NSBI writes off $10M in loans to Cape Breton responsible gaming company
NSBI writes off $10M in loans to Cape Breton responsible gaming company.
The province’s arm’s-length business development agency has written off the more than $10 million it was owed by Techlink when the Cape Breton company went out of business.
In all, Nova Scotia Business Inc. wrote off $26,236,023 that it was owed for the 2016-17 fiscal year. By far, the largest amount was owed by Techlink International Entertainment Ltd., a gaming software developer.
There were four writeoffs related to Techlink, totalling $10,088,824.
NSBI also wrote off $238,418 that was owed to it by another Cape Breton company, Billdidit.
In 2015, a receiver was appointed by three of Techlink Entertainment’s secured creditors — including NSBI — to take possession of its assets, including patents and technology, and to proceed with their sale.
NSBI provided information Tuesday indicating that it recovered $488,816 from Techlink and $125,210 from Billdidit. The writeoffs occurred after NSBI acted on all security.
Techlink, headed by John Xidos, billed itself as a responsible gaming technology firm that first opened in 1994. The company closed its doors in June 2015 after it laid off an unconfirmed number of staff. It previously had 60 employees.
Its Sydney River building was under the security of the Business Development Bank of Canada, which appointed its own receiver.
Techlink ran into difficulty in 2014 when the province pulled the plug on its responsible gambling system in video lottery terminals across Nova Scotia. The provincial government had refused the company a $750,000 cash advance on a contract with Atlantic Lottery Corp.

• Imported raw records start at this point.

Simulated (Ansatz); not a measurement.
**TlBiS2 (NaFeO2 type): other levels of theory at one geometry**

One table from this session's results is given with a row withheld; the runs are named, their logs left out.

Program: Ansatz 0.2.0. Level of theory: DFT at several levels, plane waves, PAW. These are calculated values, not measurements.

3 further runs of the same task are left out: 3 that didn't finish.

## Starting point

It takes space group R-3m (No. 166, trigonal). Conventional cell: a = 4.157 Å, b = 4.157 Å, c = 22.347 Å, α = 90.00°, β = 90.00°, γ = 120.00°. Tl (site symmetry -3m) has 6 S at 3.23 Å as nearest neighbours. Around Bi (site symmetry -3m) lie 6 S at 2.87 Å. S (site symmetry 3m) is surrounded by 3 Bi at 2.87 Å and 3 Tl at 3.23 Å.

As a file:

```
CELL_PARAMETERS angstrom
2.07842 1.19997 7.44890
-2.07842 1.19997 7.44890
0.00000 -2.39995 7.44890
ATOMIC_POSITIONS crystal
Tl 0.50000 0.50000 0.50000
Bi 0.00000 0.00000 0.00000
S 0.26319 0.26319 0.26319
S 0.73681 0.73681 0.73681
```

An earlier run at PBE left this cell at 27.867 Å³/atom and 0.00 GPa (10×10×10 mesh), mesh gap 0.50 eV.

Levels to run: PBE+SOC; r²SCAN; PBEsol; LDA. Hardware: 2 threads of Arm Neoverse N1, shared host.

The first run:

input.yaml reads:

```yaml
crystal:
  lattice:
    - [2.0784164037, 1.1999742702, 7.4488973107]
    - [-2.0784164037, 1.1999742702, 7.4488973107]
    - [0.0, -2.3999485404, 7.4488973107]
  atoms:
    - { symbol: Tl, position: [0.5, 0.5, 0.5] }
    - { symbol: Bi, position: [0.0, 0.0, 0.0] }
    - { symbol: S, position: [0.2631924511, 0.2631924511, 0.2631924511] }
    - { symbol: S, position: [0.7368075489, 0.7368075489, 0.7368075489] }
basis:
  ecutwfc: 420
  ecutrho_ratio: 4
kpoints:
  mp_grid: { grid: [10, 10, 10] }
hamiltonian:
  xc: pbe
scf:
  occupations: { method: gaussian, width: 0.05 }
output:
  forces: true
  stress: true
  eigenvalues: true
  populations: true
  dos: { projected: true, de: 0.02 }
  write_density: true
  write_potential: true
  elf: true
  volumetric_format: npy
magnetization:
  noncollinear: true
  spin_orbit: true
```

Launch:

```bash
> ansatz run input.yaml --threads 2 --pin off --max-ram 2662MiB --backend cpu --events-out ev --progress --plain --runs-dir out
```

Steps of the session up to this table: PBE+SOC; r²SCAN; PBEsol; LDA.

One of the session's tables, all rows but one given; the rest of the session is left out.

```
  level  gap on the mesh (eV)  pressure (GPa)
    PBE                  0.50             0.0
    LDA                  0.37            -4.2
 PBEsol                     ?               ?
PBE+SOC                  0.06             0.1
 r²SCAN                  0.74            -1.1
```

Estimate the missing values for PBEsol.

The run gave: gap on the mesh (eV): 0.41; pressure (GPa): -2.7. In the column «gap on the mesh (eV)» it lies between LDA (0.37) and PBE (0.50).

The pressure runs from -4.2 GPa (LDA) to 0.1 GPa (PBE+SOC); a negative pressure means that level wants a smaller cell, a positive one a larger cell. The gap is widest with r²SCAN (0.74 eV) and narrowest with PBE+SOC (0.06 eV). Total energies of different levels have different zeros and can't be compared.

NSBI had been an investor in Techlink since 2004 and had its money invested in the company through equity investments and outstanding loan amounts. The company also attracted almost $22.5 million in private investment.
In 2015, the liquidation of the Billdidit manufacturing plant and its contents — including numerous pieces of machinery and equipment — was listed on an auction and appraisal website. Billdidit, headed by company president Joe Menchefski, filed for receivership that year, according to an insolvency records search.
The company recorded no liabilities or assets with the Office of the Superintendent of Bankruptcy Canada. A year earlier, Billdidit laid off 16 employees following news that the Atlantic Canada Opportunities Agency had pulled the company’s $500,000 loan.
Sabian, an internationally renowned cymbal designer and manufacturer based in New Brunswick, acquired Billdidit in January 2014. Billdidit began operations in 2009. While it primarily developed and sold drum and percussion-related equipment, it also provided design assistance, 3D printing, advanced computer-controlled machining and component electroplating.
Techlink’s Sydney River building is seen in this June 2015 file photo.